But there are enough little dalliances with humor and fantasy and the occasional charming lyrical turn or arrangement to place these guys within at least the past half-century musically. On “Ghost of the Wondering Minstrel Boy” for example, a dead lad’s spirit wanders from a Tudor manor to an Eskimo igloo in a fruitless search of someone who will trade him a spot at their warm fire in exchange for one of his tales. In the end he is seen passing through the vacuum of space past a couple of chess-playing astronauts in their ship who refuse him admittance as well. Weird stuff, delivered with soft acoustic guitar strumming and a bleating harmonica.

But much of the album is pretty much stock folk, including the staid “Gloucester City”, the mandolin- laden “Starlight”, and the lithe love ditty “Lisa’s Song”.

Most of the songs here are a scant two or three minutes, pretty much in keeping with most traditional folk music of the period. The band does manage one extended track, the eight-minute “Caravan” that features lengthy dulcimer, mandolin and glockenspiel passages and more of Sir Wood’s spoken-word baritone in the vein of Richard Burton on Jeff Wayne’s ‘War of the Worlds’ but a bit less dramatic. This is the song that gives the album its title, coming from a passage of the now aged lad in this tale of world travels who looks back from whence he came at the end of a lifelong journey. A bit corny today, but solid stuff nearly forty years ago.

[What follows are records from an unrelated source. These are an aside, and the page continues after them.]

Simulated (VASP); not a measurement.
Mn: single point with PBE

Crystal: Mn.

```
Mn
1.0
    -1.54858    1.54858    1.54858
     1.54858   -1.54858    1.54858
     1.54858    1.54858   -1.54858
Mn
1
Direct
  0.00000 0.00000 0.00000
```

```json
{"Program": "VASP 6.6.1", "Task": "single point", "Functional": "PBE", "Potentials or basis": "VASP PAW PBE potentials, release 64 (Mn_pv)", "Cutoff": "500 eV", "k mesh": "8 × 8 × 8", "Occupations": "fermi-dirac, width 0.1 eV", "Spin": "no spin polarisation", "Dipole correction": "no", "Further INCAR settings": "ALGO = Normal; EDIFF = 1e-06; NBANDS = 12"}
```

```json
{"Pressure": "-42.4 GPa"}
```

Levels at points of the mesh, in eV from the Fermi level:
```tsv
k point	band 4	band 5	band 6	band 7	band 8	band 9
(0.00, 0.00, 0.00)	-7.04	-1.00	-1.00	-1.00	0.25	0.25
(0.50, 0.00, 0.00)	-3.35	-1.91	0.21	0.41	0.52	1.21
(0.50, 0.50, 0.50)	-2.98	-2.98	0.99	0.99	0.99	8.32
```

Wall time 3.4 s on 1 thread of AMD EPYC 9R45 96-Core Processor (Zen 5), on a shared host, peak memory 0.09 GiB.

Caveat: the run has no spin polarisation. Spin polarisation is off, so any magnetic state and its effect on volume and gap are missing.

I don’t know that this is much of a progressive album strictly speaking, but the band would do better on some of their subsequent recordings. This one is underdeveloped and not particularly ambitious, but then again it comes from a time when everything pretty much fit that description so accommodations have to be made for the period in which it was recorded I suppose. And extra kudos for the excellent album artwork and tastefully arranged liner notes. You don’t see that kind of attention paid to album art these days thanks to digital wizardry which can render something like this in minutes as opposed to the likely days or even weeks that were spent in creating it by hand so many years ago.

This is a solid three star album, not four but one that will likely appeal to many prog folk fans as well as those who just enjoy British folk music in general. Recommended if that describes you.